0

I was trying out hbase-spark connector. To start with, I am trying out this code.

My pom dependencies are:

<dependencies>
    <dependency>
        <groupId>org.apache.spark</groupId>
        <artifactId>spark-core_2.11</artifactId>
        <version>2.0.0</version>
    </dependency>
    <dependency>
        <groupId>org.apache.spark</groupId>
        <artifactId>spark-sql_2.11</artifactId>
        <version>2.0.0</version>
    </dependency>
    <dependency>
        <groupId>org.apache.hbase</groupId>
        <artifactId>hbase-spark</artifactId>
        <version>2.0.0-alpha4</version>
    </dependency>
</dependencies>

I am getting following exception while running the code:

Exception in thread "main" java.lang.NoClassDefFoundError: org/apache/spark/Logging at java.lang.ClassLoader.defineClass1(Native Method) at java.lang.ClassLoader.defineClass(ClassLoader.java:760) at java.security.SecureClassLoader.defineClass(SecureClassLoader.java:142) at java.net.URLClassLoader.defineClass(URLClassLoader.java:467) at java.net.URLClassLoader.access$100(URLClassLoader.java:73) at java.net.URLClassLoader$1.run(URLClassLoader.java:368) at java.net.URLClassLoader$1.run(URLClassLoader.java:362) at java.security.AccessController.doPrivileged(Native Method) at java.net.URLClassLoader.findClass(URLClassLoader.java:361) at java.lang.ClassLoader.loadClass(ClassLoader.java:424) at sun.misc.Launcher$AppClassLoader.loadClass(Launcher.java:331) at java.lang.ClassLoader.loadClass(ClassLoader.java:357) at org.apache.hadoop.hbase.spark.JavaHBaseContext.(JavaHBaseContext.scala:46) at com.myproj.poc.sparkhbaseneo4j.App.main(App.java:71) Caused by: java.lang.ClassNotFoundException: org.apache.spark.Logging at java.net.URLClassLoader.findClass(URLClassLoader.java:381) at java.lang.ClassLoader.loadClass(ClassLoader.java:424) at sun.misc.Launcher$AppClassLoader.loadClass(Launcher.java:331) at java.lang.ClassLoader.loadClass(ClassLoader.java:357) ... 14 more

com.myproj.poc.sparkhbaseneo4j.App.main(App.java:71) is line 67 in github code.

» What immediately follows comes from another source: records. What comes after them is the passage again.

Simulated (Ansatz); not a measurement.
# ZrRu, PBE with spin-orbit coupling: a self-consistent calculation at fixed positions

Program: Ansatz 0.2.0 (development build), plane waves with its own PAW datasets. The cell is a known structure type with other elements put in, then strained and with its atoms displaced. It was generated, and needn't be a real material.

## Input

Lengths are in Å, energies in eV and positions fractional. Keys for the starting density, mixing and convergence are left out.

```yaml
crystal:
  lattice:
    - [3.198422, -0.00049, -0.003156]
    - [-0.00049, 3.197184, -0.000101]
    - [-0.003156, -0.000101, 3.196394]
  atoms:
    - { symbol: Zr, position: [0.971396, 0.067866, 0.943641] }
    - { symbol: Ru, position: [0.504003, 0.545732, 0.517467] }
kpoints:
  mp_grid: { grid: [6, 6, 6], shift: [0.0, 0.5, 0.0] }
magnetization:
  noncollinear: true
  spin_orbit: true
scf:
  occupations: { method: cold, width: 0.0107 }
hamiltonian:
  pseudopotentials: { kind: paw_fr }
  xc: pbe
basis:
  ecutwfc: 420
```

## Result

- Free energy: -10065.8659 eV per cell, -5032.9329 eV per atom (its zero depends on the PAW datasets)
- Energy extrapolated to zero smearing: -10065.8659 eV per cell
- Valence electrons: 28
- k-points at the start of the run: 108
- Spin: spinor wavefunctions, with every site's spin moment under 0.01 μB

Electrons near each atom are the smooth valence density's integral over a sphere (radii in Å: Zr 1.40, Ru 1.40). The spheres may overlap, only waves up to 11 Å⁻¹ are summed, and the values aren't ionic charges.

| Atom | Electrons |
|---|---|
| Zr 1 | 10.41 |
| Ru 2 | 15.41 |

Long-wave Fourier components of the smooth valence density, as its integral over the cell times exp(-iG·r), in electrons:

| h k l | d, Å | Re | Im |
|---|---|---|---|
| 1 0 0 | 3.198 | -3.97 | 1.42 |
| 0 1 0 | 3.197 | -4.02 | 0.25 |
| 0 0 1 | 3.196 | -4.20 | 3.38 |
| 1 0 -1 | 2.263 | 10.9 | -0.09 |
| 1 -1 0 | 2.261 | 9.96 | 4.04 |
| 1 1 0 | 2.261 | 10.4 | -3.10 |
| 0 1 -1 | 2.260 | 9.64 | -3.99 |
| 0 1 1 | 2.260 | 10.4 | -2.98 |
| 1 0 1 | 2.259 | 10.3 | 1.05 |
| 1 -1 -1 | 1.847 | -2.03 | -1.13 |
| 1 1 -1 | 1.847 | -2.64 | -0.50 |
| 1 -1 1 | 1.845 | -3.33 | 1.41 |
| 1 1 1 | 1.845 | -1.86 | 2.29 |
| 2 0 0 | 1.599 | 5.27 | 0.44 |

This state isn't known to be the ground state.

I checked this thread. It says that I should include same versions of all libraries. Earlier, I had 2.3.0 versions of spark libraries in my pom. But I realized that hbase-spark has latest version 2.0.0. So I downgraded versions of of all spark libraries to 2.0.0. But I am still getting the same exception.

Or do I have to stick to 1.X.X versions only for using this, as this answer says its been removed after version 1.5.2?

Ramesh Maharjan
  • 41,071
  • 6
  • 69
  • 97
Mahesha999
  • 22,693
  • 29
  • 116
  • 189

1 Answers1

1

Sean Owen suggested in http://community.cloudera.com/t5/Advanced-Analytics-Apache-Spark/Hit-quot-Exception-in-thread-main-java-lang-NoClassDefFoundError/td-p/44486 that "You shouldn't use org.apache.spark.Logging in your app at all. That's likely the problem and solution."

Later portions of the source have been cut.